So many varieties! I especially love that thornless one (having had my share of run-ins with the thorny kind) -- I hope the attempt to get one into a pot works.

Thank you so much for the link to the Bower blog -- that was really interesting! I'll keep my fingers crossed that you're able to see that exhibit in one of its other two locations; it truly was fascinating.

5:10 PM  
Blogger amy said...

We have thorny fruity vines, too, and I assume they're edible but because I don't know for sure what they are, I've never tried. Maybe I could get myself an expert out here!

5:16 PM  
Blogger Alwen said...

The majority of the native Rubus species are edible, or at least non-poisonous. The blackberries I can are not very tasty out of hand, but they're great after soaking for a couple of months in medium syrup!

5:24 PM  
Blogger Roxie said...

Out here on the left coast we have another hybrid called the Marion Berry. Bigger than a blackberry and not quite as intenselly flavored.

6:49 PM  
Blogger Virginia said...

I miss the blackberry bushes we had in Oregon. Even the dogs got into the act (and would eat blackberries until they got sick.) and were very good at avoiding the brambles with their mouths, but would get hopelessly stuck in their fur.

Mmm. summer.

11:31 AM  
Blogger Donna Lee said...

I agree with your assessment of blackberries/black raspberries. I've seen both in the stores around here and they're subtly different.

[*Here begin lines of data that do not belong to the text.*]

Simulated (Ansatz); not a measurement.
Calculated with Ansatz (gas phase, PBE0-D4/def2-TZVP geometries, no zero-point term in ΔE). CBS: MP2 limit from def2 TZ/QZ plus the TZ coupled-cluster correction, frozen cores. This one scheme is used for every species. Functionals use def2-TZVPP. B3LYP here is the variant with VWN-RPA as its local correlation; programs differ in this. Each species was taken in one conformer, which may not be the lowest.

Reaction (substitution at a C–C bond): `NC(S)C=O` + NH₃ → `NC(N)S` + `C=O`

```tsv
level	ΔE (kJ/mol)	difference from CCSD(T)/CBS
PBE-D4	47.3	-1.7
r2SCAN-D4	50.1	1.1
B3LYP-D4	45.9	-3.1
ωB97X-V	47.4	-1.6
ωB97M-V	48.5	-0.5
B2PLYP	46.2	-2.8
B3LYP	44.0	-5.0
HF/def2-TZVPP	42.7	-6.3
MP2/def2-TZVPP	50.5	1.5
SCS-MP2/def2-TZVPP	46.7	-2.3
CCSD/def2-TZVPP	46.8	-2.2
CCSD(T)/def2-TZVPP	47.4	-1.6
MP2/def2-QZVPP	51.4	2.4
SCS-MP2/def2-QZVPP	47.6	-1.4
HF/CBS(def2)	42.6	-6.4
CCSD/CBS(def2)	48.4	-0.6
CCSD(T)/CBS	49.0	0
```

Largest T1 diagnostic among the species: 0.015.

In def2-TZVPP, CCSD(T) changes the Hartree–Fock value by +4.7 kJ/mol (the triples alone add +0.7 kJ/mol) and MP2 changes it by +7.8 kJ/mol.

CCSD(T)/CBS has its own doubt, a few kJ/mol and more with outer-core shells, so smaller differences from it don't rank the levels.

We have a mulberry tree (and you can guess how one can tell the birds eat mulberries!) and if we're lucky, we get a small bit of them before the birds get them all.

12:40 PM  
Blogger Sharon said...

The raspberries and blackberries I have seen growing wild are hollow in the centre. The thimbleberries fruit later and have white centres. The thimbleberries are larger and not as sweet, but they make nice pies.